Daily Archives: March 2, 2024

Judge skeptical of lawsuit brought by Elon Musk’s X over hate speech research – NPR

Posted: March 2, 2024 at 2:25 pm

Elon Musk departs the Phillip Burton Federal Building and United States Court House in San Francisco, on Tuesday, Jan. 24, 2023. Benjamin Fanjoy/AP hide caption

Elon Musk departs the Phillip Burton Federal Building and United States Court House in San Francisco, on Tuesday, Jan. 24, 2023.

A federal judge in San Francisco appears poised to toss a lawsuit brought by Elon's Musk's X against a nonprofit that found the platform allowed hate speech to spread on the site once known as Twitter.

Last year, lawyers for X sued the Center for Countering Digital Hate, claiming the group improperly scraped X to prepare damning reports about the proliferation of hate speech on the site.

But in a hearing over Zoom on Thursday, U.S. District Judge Charles Breyer appeared highly skeptical of the case, devoting the majority of the proceeding to grilling Musk's lawyer over why the lawsuit was brought at all.

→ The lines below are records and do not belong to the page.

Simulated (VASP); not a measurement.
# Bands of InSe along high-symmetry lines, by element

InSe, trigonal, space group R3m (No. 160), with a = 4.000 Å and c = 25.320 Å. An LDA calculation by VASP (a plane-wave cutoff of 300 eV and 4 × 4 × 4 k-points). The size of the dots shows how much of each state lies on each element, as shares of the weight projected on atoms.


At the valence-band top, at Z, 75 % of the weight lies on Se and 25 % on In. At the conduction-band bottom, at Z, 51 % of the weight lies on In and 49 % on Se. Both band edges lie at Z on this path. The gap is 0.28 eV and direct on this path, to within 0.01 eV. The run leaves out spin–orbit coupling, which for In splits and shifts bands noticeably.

Jon Hawk, X's lawyer, said at core the suit is about honoring data security agreements to protect the platform's users.

Breyer was unconvinced.

"You put that in terms of safety, and I've got to tell you, I guess you can use that word, but I can't think of anything basically more antithetical to the First Amendment than this process of silencing people from publicly disseminated information once it's been published," Breyer said.

"You're trying to shoehorn this theory by using these words into a viable breach of contract claim," the judge added.

X contends that the CCDH violated the platform's terms of service by using a third-party tool called Brandwatch to analyze posts on the site to prepare reports critical of X.

The social media company argued that, in the process, CCDH gained unauthorized access to nonpublic data.

Much of Thursday's hearing turned on what exactly constitutes scraping and whether the center did indeed violate X's terms of service by collecting data for its reports.

X is seeking damages from the center, arguing that the platform lost tens of millions of dollars from advertisers fleeing the site in the wake of the nonprofit's findings.

But in order to make this case, X had to show the group knew the financial loss was "foreseeable" when it started its account and began abiding by Twitter's terms of service, in 2019, before Musk acquired the site.

X lawyer Hawk argued that the platform's terms of service state that the rules for the site could change at any time, including that suspended users whom the group says spread hate speech could be reinstated.

And so, Hawk said, if changes to the rules were foreseeable, then the financial loss from its reports on users spreading hate should have also been foreseeable.

This logic confused and frustrated the judge.

"That, of course, reduces foreseeability to one of the most vapid extensions of law I've ever heard," Breyer said.

John Quinn, an attorney for CCDH, said the researchers' use of the third-party search tool never accessed non-public posts

"This idea that this is about data security, this is about user data, there was something to investigate, is implausible," Quinn said.

Among CCDH's reports was one highlighting how X took no action against 99 out of 100 users it flagged for posting hate, including racism, homophobia and Neo-Nazism.

Research into the uptick of hate speech on X has in part fueled an exodus among advertisers on the platform that has so kneecapped the company that Musk himself has repeatedly floated the possibility of bankruptcy.

Late late year, major advertisers like Walmart, Apple, Disney and IBM stopped advertising on X after Musk endorsed an antisemitic post that claimed Jewish communities push hatred of white people.

In response, Musk lashed out. He told companies: "Don't advertise" and used the F-word on the stage of a public event to curse out firms that distanced themselves from the platform.

CCDH, through its spokespeople and staff, has tied its legal battle with Musk to last year's boycott.

The group has portrayed X's lawsuit as Musk's attempt to silence criticism, and in Thursday's hearing, the group cited California's so-called anti-SLAPP laws which protect people and groups from frivolous lawsuits aimed at suppressing free speech.

"Everything in that statute recognizes that very often the litigation itself is the punishment," Quinn told the judge. "We are representing a non-profit organization here being sued by the world's richest man."

Near the end of the hearing, the judge asked why X didn't bring a defamation suit if the company believes its reputation has been harmed by the nonprofit organization.

But one cannot win a defamation suit, he noted, if the statements being challenged are true.

"You could've brought a defamation case, you didn't bring a defamation case," Breyer said. "And that's significant."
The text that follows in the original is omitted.